There has been a spate of ads and announcements
over the last 3-4 weeks by banks in India about the introduction of the new Cheque Truncation System, CTS-2010, from the new year. For the uninitiated, CTS transforms cheque clearing from a paper-intensive to a digital process whereby only images of cheques
move between the payer bank, payee bank and the clearing house (which, in this case, is India's central bank, Reserve Bank of India). To ensure interoperability of the standard electronic process across all participating banks, the central bank has mandated
the use of a uniform "CTS2010-compliant" cheque format that differs from the diverse cheque formats in use at present. In line with this, banks have been asking their customers to contact their nearest branch to collect the new CTS2010-compliant cheque books
ASAP since their existing cheques would become invalid after 31 December 2012.

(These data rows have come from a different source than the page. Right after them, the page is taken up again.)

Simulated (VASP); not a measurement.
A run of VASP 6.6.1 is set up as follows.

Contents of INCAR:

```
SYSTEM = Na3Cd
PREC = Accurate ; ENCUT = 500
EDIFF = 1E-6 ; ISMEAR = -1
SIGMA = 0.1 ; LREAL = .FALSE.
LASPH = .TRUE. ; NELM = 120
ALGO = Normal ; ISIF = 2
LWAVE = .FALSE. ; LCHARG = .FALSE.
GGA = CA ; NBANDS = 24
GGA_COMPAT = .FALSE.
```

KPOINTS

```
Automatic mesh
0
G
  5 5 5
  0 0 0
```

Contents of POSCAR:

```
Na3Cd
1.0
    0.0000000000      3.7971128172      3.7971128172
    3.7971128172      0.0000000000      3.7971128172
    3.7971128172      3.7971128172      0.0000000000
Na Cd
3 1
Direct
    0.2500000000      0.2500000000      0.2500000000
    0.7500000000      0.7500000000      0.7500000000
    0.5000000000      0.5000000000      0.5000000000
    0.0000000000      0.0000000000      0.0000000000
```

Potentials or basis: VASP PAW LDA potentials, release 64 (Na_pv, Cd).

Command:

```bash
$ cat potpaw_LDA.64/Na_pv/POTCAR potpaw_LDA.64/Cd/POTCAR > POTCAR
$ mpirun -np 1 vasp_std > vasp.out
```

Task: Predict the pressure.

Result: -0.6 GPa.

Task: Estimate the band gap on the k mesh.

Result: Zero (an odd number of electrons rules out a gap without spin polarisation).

While the need to visit the branch was a minor irritant, I took it as a small price to pay for the nation's leap to the next generation of payments technology. Incidentally, I find cheques far more convenient than electronic payments and therefore don't
consider CTS to be anachronistic. So much so that I'll take this opportunity to reiterate my long-held belief that Mobile RDC - the smartphone extension of the cheque truncation system implemented in the USA in 2004 - is the only mobile banking killer-app
so far. But, I digress. Coming back to CTS-2010, I took the time off to get hold of the new cheque books from all my banks and thought that that was all there was to the imminent cutover to CTS-2010.
Alas, that was not to be.
When I read this news article yesterday, I realized the full import of CTS-2010 and began
wondering if CTS didn't stand for Contract Termination System. Let me explain.
Banks making mortgages and auto loans to their retail customers collect repayments by way of Electronic Clearance Service (or ECS, as direct debit mandates are called in India) or post dated cheques (PDCs). Homeowners letting out their houses take PDCs from
their tenants towards monthly rent. Manufacturers in certain industries (e.g. FMCG) ship goods to their stockists against pre-signed cheques held in their custody, with each cheque dated to match the respective date of shipment.
In all cases, the PDCs for the entire contract duration (e.g., 11 or 22 months in the case of a house lease agreement) are collected upfront at the time of entering into the contract. By following this practice, which is common in many countries apart from
India, payees (recipients of the cheques) ensure that they're saved the trouble of having to chase payers (issuers of the cheques) for payments every month. While this might come as a surprise to readers in Europe and America, collecting payments in many parts
of the world, including India, is not as simple as submitting the invoice when the job is done. Besides, since litigating a breach of contract can be extremely time-consuming, taking PDCs in advance also serves as an implicit promise that the buyer / payee
will honor his or her side of the contract because cheque bouncing is a criminal offence. As a result, very few parties will go ahead with contracts of these type - however ironclad they otherwise are - unless they’re accompanied by PDCs.
Now, the cutover to the new CTS system effectively voids all these contracts by making the PDCs invalid from the new year - invalid simply because the cheques held by payees are not CTS2010-compliant.
The authorities are trying to suggest that it's all a simple matter of the payee contacting the payer and exchanging CTS2010-compliant PDCs for the old ones. I can think of at least three situations where it's not as simple as that:
- Payees are unable to follow up with payers to get new cheques before the deadline elapses.
- Payers are unable to collect their new cheque books from their banks because they're traveling, have relocated or some other reason.
- Payers develop "buyer's remorse" and procrastinate about issuing new cheques.
There are already talks about conducting a three month "parallel run" during which time the clearing house would accept both old and new cheques. This should provide some relief to payees facing the first two situations - they can simply keep depositing
the old cheques during this period and follow up in parallel for the new cheques. Manufacturers facing the third situation can simply suspend supplies to procrastinating stockists. However, since borrowers have already taken possession of their homes or automobiles
and tenants have already occupied the houses, banks and landlords don't have an easy way out of Situation # 3.
With the launch barely three weeks away, I don't hear any alarm bells from banks or landlords about the 'contract-termination' ramification of CTS-2010. A few bankers have attempted to make light of the issue by saying that most of their loan repayments
are covered by ECS mandates, which remain unaffected by CTS-2010. Unless "most" means 95% or more, I suspect that the sheer volumes represented by the residual cases would still warrant massive efforts on the part of banks to contact borrowers and make them
issue new CTS2010-compliant PDCs. It's going to be interesting to watch this space over the next few weeks.